By John Stang
Marking the tenth anniversary of that tragic day on September 11 makes us all ponder the question: Have we made progress since that time in fighting the so called “War on Terror?” Disturbingly, only 42% of Americans think the U.S. is “winning” the this war, while 46% see neither side as being able to claim victory. Declaring a War on Terror is about the same as declaring a war on any general noun, like drugs or poverty. There is not a clear way to measure winning. Evening defining the word “terrorism” is difficult. As the old saying goes, “One man’s terrorist is another man’s freedom fighter.”
After 9/11 happened, President Bush believed that this was the work of evil, even using the term “evildoers” from time to time describe the terrorists. Evil implies that there is no underlying motivation behind the person committing the act of violence. Starting the debate with that tone is the first, and still continues to be, our biggest mistake. Understandably, after 9/11 no one really bothered to have the conversation regarding the complexities of why the attack occurred. Meaning, no one wanted to address that somehow the U.S. policies in the Arab world or a possible Islamic revolution were taking place. Instead, we did as Charles Krauthammer proclaimed:
9/11 was our Pearl Harbor. This time, however, the enemy had no home address. No Tokyo. Which is why today’s war could not be wrapped up in a mere four years. It was unconventional war by an unconventional enemy embedded within a worldwide religious community. Yet in a decade, we largely disarmed and defeated it, and developed — albeit through trial, error, and tragic loss — the means to continue to pursue its remnants at rapidly decreasing cost. That is a historic achievement.

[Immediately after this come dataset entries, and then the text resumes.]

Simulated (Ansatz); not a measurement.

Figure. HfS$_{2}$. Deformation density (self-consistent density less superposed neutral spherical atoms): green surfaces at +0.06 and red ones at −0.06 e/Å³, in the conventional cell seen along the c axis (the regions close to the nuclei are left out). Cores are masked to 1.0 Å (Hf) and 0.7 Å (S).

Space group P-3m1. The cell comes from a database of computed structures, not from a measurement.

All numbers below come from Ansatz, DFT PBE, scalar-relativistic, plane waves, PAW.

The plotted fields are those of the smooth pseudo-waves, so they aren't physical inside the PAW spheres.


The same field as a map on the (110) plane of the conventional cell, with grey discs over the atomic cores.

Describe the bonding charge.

We saw 9/11 as Pearl Harbor, our generations historic act. Radical Islam became the enemy and no one, although some did, really questioned that black and white picture. Ten years on, we continue to fight the War on Terror through the same prism. This led us to make somewhat bad foreign policy choices. The Wars in Afghanistan and Iraq, secret drone attacks in Yemen Pakistan and Somalia are all consequences of this thinking. Robert Klitzman at the Nation best sums up the point I’m trying to make when he writes:
In May, when US troops killed Osama Bin Laden, friends called my family and me and asked if we were now celebrating in the street. I was relieved, but I was not celebrating. I know that terrorism continues, and that we still needed to understand why – that there were lessons we perhaps still have not learned. Some still hate the US because we continued to support corrupt dictators like former Egyptian president Hosni Mubarak, and these outsiders saw us as greedy and imperialistic. In response to these thoughts, I wrote an op-ed piece in the New York Times, articulating these feelings.
The one lesson we should all draw from 9/11 is that the world is complicated and not just one grand foreign policy strategy should be applied to solve such complex problems as terrorism. That is not to say the U.S. did not make smart choices along the way, we certainly have. Both Krauthammer and Klitzman reflect the respective views of the conservative and liberal movements. The former sees it as a war on traditional American values while the latter looks as at 9/11 as reaction to U.S. Middle East policy missteps. This debate is not new. The Cold War reflected the same debate in regards to the spread of communism. Certainly, this debate will not go away. In the end, the War on Terror is not something you win, but rather a state of mind to how to look at the world. I think that the best way to honor the memory of those who were lost is to ask ourselves if we have a better understanding of the world then we did 10 years ago. If the answer is no, then maybe a paradigm shift is needed.